AWS Data Engineer
Posted on Oct 31, 2020 by Trust In Soda
AWS Data Engineer - Belgium (On-Site) - 11 Month Contract
AWS Data Engineer
Length: 11 Months
Location: Brussels, Belgium
Soda's key client in Belgium is working on a central policy support platform that collects the energy consumption data of all buildings and infrastructure used by the public sector with the goal of presenting a report about the evolution consumption. The platform will allow the client to visualizes savings measures, grants and funds, succession tools and the 2030 targets.
The platform is set up on Amazon Web Services and uses various PAAS and IAAS solutions.
The data lake/data warehouse used for all kinds of reporting and analysis purposes uses the following Amazon Web services:
- Data pipelines and EMR for loading and processing data.
- S3 for storing files
- Amazon Redshift (DWH)
- Tableau as a reporting environment
- Athena for querying flat files in the data lake
- SQL server as Back End database of the Terra web application
- Lambda for running Back End services
- DMS for synchronization of data including from SQL server to redshift
For example, for processing the consumption data provided on a daily basis, Python and Spark are used as an ETL process to merge the new consumption data in the Redshift DWH with pre-existing data.
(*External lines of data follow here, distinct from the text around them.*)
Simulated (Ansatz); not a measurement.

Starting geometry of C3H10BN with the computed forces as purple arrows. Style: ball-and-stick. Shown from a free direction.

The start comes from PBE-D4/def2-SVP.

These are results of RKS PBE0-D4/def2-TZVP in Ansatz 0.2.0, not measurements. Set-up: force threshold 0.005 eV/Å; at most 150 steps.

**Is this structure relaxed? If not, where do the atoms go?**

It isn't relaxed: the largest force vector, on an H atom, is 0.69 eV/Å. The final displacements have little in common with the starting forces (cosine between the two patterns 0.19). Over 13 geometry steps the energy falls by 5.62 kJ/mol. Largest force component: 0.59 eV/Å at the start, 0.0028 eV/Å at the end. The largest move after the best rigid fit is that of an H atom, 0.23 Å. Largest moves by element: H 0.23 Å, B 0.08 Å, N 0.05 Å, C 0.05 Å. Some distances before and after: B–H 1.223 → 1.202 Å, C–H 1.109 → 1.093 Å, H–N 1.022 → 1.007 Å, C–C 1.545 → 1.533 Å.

In addition, links are made with many other data sources for enriching the data warehouse. The code's version control uses GIT, and the release process (dev, stg, prod) uses MS Devops. The latter is also used for following up sprints, user stories, tasks, ...
- Manage the existing stack of data flows and pipelines in the AWS cloud environment that uses, among other things, S3, EMR, Spark, Redshift, Lambda, Python.
- Build complex data models to generate further analytical insight
- Write high-quality code to further develop the data platform.
- Link/integrate new data sources of various origins into the existing solution.
- Analyse the existing processes and advise where performance gains and cost savings can be achieved.
- Implement quality controls of the data and alert the stakeholders so that the necessary actions can be taken.
- Data Pipelines
- SQL Server
- Agile SCRUM methodology